VIEWS OF LAKE TANGANYIKA.

Burton considered the march from the Malagarazi River to Lake Tanganyika the worst part of his journey. It led through a perfect wilderness, with all the diversities of jungle, swamp, rugged hills, and rocky ravines swept by mountain torrents.

After much labor, Burton and his followers reached the lake. His first feeling was one of disappointment.

Having traveled through screens of lofty grass, which gradually thinned out into a scanty forest, he climbed a steep, stony hill, thinly covered with thorny trees. From the top of this hill he could see a faint streak of light below. This he judged was the lake. Seen through the veil of trees and the broad rays of sunshine, the lake seemed to be shrunken in its proportions.

As he advanced a few steps, the whole scene burst upon his view. He was filled with admiration, wonder, and delight at its beauty. To quote his words:—

"Nothing could be more beautiful, more picturesque, than the first view of Lake Tanganyika, as it lay in the lap of the mountains, basking in the gorgeous tropical sunshine. Below and beyond a short foreground of rugged and precipitous hill-fold, down which the footpath zigzags painfully, a narrow strip of emerald green, never sere, and marvelously fertile, shelves towards a ribbon of glistening sand, here bordered by sedgy rushes, there cleanly and clearly cut by the breaking wavelets.

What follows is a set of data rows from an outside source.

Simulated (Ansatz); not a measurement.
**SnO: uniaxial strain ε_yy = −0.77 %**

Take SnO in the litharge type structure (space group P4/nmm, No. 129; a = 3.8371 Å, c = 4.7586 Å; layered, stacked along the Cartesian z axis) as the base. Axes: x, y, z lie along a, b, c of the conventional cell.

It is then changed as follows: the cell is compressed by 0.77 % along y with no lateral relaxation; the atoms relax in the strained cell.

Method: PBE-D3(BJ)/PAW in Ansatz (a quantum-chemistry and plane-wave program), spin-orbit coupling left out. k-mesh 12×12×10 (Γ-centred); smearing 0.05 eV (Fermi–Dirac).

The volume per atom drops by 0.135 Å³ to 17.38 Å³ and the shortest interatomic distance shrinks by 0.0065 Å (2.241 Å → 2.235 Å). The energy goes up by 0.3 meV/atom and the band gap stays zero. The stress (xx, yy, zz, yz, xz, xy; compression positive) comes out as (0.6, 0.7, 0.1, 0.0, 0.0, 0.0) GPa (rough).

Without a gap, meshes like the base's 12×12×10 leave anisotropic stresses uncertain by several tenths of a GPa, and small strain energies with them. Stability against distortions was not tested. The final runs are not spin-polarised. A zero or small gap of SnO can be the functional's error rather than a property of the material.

"Farther in front stretched the waters, an expanse of the lightest and softest blue, in a breadth varying from thirty to thirty-five miles, and sprinkled by the crisp east wind into tiny crescents of sunny foam.

"The background is a high and broken wall of steel-colored mountain, here flecked and capped with pearly mist, there standing sharply penciled against the azure sky. Its yawning chasms, marked by a deep plum-color, fall towards dwarf hills of mold-like proportions, which apparently dip their feet in the wave.

"To the south, and opposite the long, low point behind which the Malagarazi River discharges the red loam suspended in its violent stream, lie the bluff headlands and capes of Uguha; and, as the eye dilates, it falls upon a cluster of outlying islets speckling a sea horizon.

"Villages, cultivated lands, the frequent canoes of the fishermen on the waters, and, on a nearer approach, the murmur of the waves breaking upon the shore, give something of variety, of movement, of life to the landscape, which, like all the fairest prospects in these regions, wants but a little of the neatness and finish of art,—mosques and kiosks, palaces and villas, gardens and orchards,—contrasting with the profuse lavishness and magnificence of nature, and diversifying the expanse of excessive vegetation, to rival, if not to excel, the most admired scenery of the classic regions.

"The riant shores of this vast crevasse appeared doubly beautiful to me after the silent and spectral mangrove creeks on the East African seaboard, and the melancholy, monotonous experience of desert and jungle scenery, tawny rock and sun-parched plain, or rank herbage and flats of black mire. Truly it was a revel for soul and sight."

In further accounts this same author describes the African canoe, which is simply a scooped-out log. In such a climate as that of Africa a canoe cracks, and for want of calking it often becomes so leaky as to require constant baling. The crew take turns in thus keeping the craft from sinking.

A canoe of this sort has neither masts nor sails. In place of a rudder there is an iron ring in the stern. The steering, however, is really done by the paddle. There are no oars, and the paddle, which takes the place of oars, is exceedingly clumsy.

The crew seat themselves on narrow benches, two sitting in a space scarcely large enough for one person. In the center of the canoe is a clear space about six feet long. This is used to store the cargo, passengers, cattle, slaves, and provisions.

In describing the natives Burton says: "The lakists are an almost amphibious race, excellent divers, strong swimmers and fishermen. At times, when excited by the morning coolness and by the prospect of a good haul, they indulge in a manner of merriment which resembles the gambols of sportive water fowls.

"Standing upright and balancing themselves in their hollow logs, which appear but little larger than themselves, they strike the water furiously with their paddles, skimming over the surface, dashing to and fro, splashing one another, urging forward, backing, and wheeling their craft, now capsizing, then regaining their position with wonderful dexterity.

"They make coarse hooks, and have many varieties of nets and creels. Conspicuous on the waters and the villages is the dewa, or otter of Oman, a triangle of stout reeds, which shows the position of the net. A stronger kind, and used for the larger ground fish, is a cage of open basket work, provided like the former with a bait and two entrances. The fish, once entangled, cannot escape, and a log of wood used as a trimmer, attached to a float-rope of rushy reeds, directs the fisherman."

The results of Burton's trip up and down the lake, owing to the obstinacy of the native guides, were not very important. The shores of the lake he found to be very muddy, and the landscape bright and green with vegetation. The inhospitable natives, although favored with every blessing of so luxuriant a climate, were ignorant and barbarous.

Tanganyika is probably the longest fresh water lake in the world. It occupies an area of nearly thirteen thousand square miles, and has a coast line of nine hundred miles in extent.